Buffalo Blankets
I really love Super Bowl food – lots of spicy snacks perfect for a crowd of football fans. Two of my favorites are Buffalo Wings and Pigs in Blankets. I could easily gobble up entire bowls of wings or pigs in blankets with absolutely no remorse! Great comfort food whether or not your team is winning.
Pigs in Blankets are small sausages wrapped in pastry then baked, served with a mustard dipping sauce. I often make them using Pillsbury Crescent Dough. It only takes a couple of minutes to wrap small sausages in the dough and then bake them for 10 minutes. They are a quick and easy appetizer when unexpected guests arrive.

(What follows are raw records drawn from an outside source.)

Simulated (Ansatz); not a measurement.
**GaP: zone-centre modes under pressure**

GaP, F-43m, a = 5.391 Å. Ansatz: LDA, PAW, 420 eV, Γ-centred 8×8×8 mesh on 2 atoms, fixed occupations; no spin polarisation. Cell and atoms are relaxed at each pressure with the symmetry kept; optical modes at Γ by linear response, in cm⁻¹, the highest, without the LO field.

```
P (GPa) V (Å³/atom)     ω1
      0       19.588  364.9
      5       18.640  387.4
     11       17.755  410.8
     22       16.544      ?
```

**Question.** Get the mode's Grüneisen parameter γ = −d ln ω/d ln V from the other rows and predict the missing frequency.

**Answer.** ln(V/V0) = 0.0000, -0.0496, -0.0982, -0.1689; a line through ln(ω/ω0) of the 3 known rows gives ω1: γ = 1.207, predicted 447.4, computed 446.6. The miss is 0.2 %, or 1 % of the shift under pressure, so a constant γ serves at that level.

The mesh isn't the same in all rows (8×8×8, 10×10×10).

Buffalo Wings are thought to have originated in 1964 at the Anchor Bar in Buffalo, New York: chicken wings that have been deep fried then coated with a spicy vinegar-cayenne pepper sauce and served with celery sticks and blue cheese or ranch dressing. The culinary term “buffalo” is now used to describe any dish made with a similar sauce, such as buffalo shrimp or even buffalo pizza.
The problem I have with serving buffalo wings is that they create quite a mess. Fingers get coated with the sauce requiring lots of napkins and then there’s a big pile of chicken bones to deal with.
This year my solution was to take the best parts from each appetizer and make something new: Buffalo Blankets! I tossed shredded rotisserie chicken in buffalo sauce, added a small piece of celery, wrapped them in small blankets of Pillsbury dough, and baked them until the dough was nicely toasted. Served hot from the oven with blue cheese dressing for dipping – it was the perfect marriage of two of my favorite Super Bowl foods! Finger food – spicy flavor – easy to make - and little cleanup required.
Sadly, but not unexpectedly, our favorite football team isn’t playing in this year’s Super Bowl. As a matter of fact, our team hasn’t won a Super Bowl since 1969. But we can still put on our green-and-white team jerseys one more time and watch the final game of the season, reminiscing about the past while enjoying some delicious buffalo blankets.
BUFFALO BLANKETS
Ingredients
2 cups shredded baked rotisserie chicken
1 cup buffalo wing sauce (My favorite is M. Moore’s Original Buffalo Sauce)
4 celery stalks
1 package Pillsbury Crescent Rolls
Flour
Olive oil spray
Blue Cheese Dressing (My favorite is Kraft Roka Blue Cheese Dressing)
Preheat your oven to 375 degrees. Line a baking sheet with non-stick foil.
In a small bowl, toss the chicken with the buffalo wing sauce. Stir to make sure that the sauce is even distributed.
Slice each celery stalk in half crosswise, then cut each half into four lengths. Each celery stalk will make a total of 8 thin pieces, each about 2 ½ inches long. You’ll need 32 pieces of celery for the recipe.
Open the package of Pillsbury Crescent Rolls and divide it in two. Set one half aside. On a lightly floured surface, place one half of the dough and sprinkle with a little additional flour. Use a rolling pin to gently stretch the dough and seal all the seams, forming a single large square.
Use a paring knife to cut the dough into 16 square pieces (four rows/four columns).
Pick up a piece of dough and place about 1 tablespoon of chicken and a piece of celery near one corner. Roll up the dough diagonally to wrap the chicken and celery in a “blanket.” Place the roll-up on the baking sheet being careful to leave a little room for the dough to expand as it bakes. Continue filling and rolling all 16 pieces of dough.
Lightly spray the roll-ups with a little olive oil spray to help the dough brown evenly while baking. Bake at 375 degrees for 10 minutes until lightly browned. Use a spatula to place the warm buffalo blankets on a serving platter.
While the first batch is baking, continue making the rollups with the other half of the dough, repeating the process as before.
Serve the buffalo blankets immediately with a bowl of blue cheese dressing for dipping.